Television pioneer Sonia Manzano discusses role in promoting value of diversity in 2020 MLK Address

Manzano, who portrayed "Maria" on "Sesame Street" for more than four decades, discussed how her early life and pride in her Puerto Rican heritage influenced her life in television.

As a child, Sonia Manzano spent a lot of time watching television. What she saw displayed on the screen in her South Bronx home didn’t reflect the people she saw in her own family or passed on the street. These shows were set in places that looked nothing like the neighborhood she found outside her front door.

“In all the hours I watched television, I never saw anyone who looked like me, or lived in the same neighborhood I did,” said Manzano, who is Puerto Rican. “Not seeing yourself reflected in the media has a stunningly adverse effect on you. It makes you think that you are invisible. It makes you think that society doesn’t see you and it makes you wonder what you could possibly contribute to a society that doesn’t see you.”

Manzano would change that for generations of young people who tuned in to “Sesame Street,” which recently marked the 50th anniversary of its first broadcast in 1969. Joining the cast in the first years of the show as “Maria,” Manzano would spend more than 40 years in the role with the iconic show after becoming the first Latina to be cast in a national television series.

On Tuesday night in McCrary Theatre on Elon’s campus, Manzano delivered the Martin Luther King Jr. Commemorative Address, drawing upon the words and legacy of the slain civil rights leader while talking about her own sense of her culture and heritage impacter her approach to teaching and reaching millions of children throughout her years on the air.

Manzano was a student at Carnegie Mellon University in Pittsburgh when she saw the first broadcasts of “Sesame Street,” and for the first time saw black actors and actresses playing warm and loving characters against a backdrop that mirrored her own neighborhood in the Bronx. “I was amazed,” Manzano told the crowd in McCrary. “Let me remind you that in 1969, you rarely saw anyone of color on television, and if you did, they weren’t the warm and loving couple that ‘Susan’ and ‘Gordon’ was.”

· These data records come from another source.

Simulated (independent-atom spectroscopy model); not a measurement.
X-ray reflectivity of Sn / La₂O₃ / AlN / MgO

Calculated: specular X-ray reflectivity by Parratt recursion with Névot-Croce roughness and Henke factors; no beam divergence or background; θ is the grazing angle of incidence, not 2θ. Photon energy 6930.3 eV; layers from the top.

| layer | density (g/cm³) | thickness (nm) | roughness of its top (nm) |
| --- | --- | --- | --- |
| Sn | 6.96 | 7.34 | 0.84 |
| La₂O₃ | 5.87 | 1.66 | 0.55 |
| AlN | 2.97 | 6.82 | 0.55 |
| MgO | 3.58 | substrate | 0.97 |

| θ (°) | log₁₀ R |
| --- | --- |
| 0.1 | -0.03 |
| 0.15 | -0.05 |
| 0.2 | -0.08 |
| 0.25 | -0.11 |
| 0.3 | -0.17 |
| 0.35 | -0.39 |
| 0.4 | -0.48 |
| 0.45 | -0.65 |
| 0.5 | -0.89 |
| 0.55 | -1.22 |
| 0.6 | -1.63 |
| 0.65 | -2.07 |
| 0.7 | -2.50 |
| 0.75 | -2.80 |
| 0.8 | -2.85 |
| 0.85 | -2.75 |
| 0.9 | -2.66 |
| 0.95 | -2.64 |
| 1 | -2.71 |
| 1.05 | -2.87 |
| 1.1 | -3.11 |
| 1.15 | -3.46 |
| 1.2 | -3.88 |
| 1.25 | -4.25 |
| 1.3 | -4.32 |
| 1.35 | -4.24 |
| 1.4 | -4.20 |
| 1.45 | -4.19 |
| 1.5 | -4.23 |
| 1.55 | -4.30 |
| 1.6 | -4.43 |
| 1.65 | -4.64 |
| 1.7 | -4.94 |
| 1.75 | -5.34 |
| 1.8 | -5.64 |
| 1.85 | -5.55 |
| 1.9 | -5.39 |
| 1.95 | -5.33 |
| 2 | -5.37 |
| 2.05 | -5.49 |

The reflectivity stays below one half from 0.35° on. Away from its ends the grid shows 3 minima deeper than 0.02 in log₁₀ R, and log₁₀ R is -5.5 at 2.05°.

Manzano’s parents were originally moved from Puerto Rico to New York when she was still a child. Growing up, there was tension between what they said about the difficulty of their lives on the island, and their memories of life there and the special place it occupied in their hears. As the civil rights movement grew, Manzano said she initially had difficulty determining where exactly she fit as a Puerto Rican and Latina before gaining inspiration and pride from the activist group The Young Lords, which pushed for Puerto Rican self-determination and equality first in Chicago and then in New York.

“This had a profound effect on me,” she said. “All of a sudden I wanted to know more about my people and where I had come from. I became proud of who I was. I embraced the identification of being called, ‘nuyorican,'” a term adopted by Puerto Ricans who lived in New Work and melded the two cultures.

Within Puerto Rican families, including her own, she saw a diversity of skin colors, with some racially mixed cousins with darker skin, and some with skin lighter than hers. Seeing the ongoing struggle against segregation in Alabama and elsewhere in the South, as a child she was fearful of being separated from fellow Puerto Ricans based on the color of their skin.

“I worried that if my cousin and I found ourselves in the South, and had a take a bus, I would have to sit in the front, and I was sure then I would not know when it was time to get off,” she said. “On some deeper level, I felt afraid that our imagined bus separation would result in us seeing each other in a different light.

“I think Dr. King’s example and my own personal one illustrates the wearing down on children that inequality creates,” Manzano said. “It starts at an early age and the results are long-lasting. Sesame Street understood that. The idealistic idea behind the show was to help dispel years of children receiving messages that challenge their self-worth.”

It was Latino activists who pushed Sesame Street to expand the diversity of characters on the show, which resulted in 1971 in Manzano joining the cast as “Maria” and actor Emilio Delgado joining as “Luis.” The characters worked together in the Fix-It Shop where Manzano joked Tuesday she spent 44 years repairing the same toaster.

Manzano brought to the role her own experiences growing up in the Bronx and the pride that had grown within her of being a Puerto Rican and a Latina. “My effect on the show was in keeping with the social realizations I was going through at the time,” she said. “The producers kept telling me that Maria should be a real person. The only way to do that was to never forget who I was. So I always imagined a little kid watching television looking for comfort the same way I used to watch television to look for comfort.”

While proud of all that she, her cast members and the show has accomplished, Manzano said she is also disappointed that much of the momentum created during the civil rights movement has not led to sustained and broader changes in society. “We deny climate change even as we burn in the fires that climate change causes,” Manzano said. “We are living in such harsh, unsympathetic times. People aren’t happy to win elections. They have to kick the defeated as well.”

That said, the civil rights movement and the legacy of King have shown that things can change within a generation, and she’s optimistic that change will continue going forward. “Young people began the movement in the 1960s, and they can do it again,” she said.

Manzano is grateful for the praise she receives for breaking new ground in television, but admits that she’s not the only one who could have accomplished what she has accomplished. “I was simply one of the first who was allowed a seat at the great American table,” she said.

Manzano was introduced at the event by Associate Professor of Education and Director of Intercultural Education Cherrel Miller Dyce, who said the commemorative address is the anchor for the broad variety of events Elon hosts during January to celebrate the work of King. “I often imagine what the state of this republic would be if Dr. King was still alive,” Miller Dyce told the crowd. “In these moments of reflection, I am comforted that although he’s no longer here, the spirit of his passion, commitment, tenacity, reconciliation and relentless faith lives in you and me.”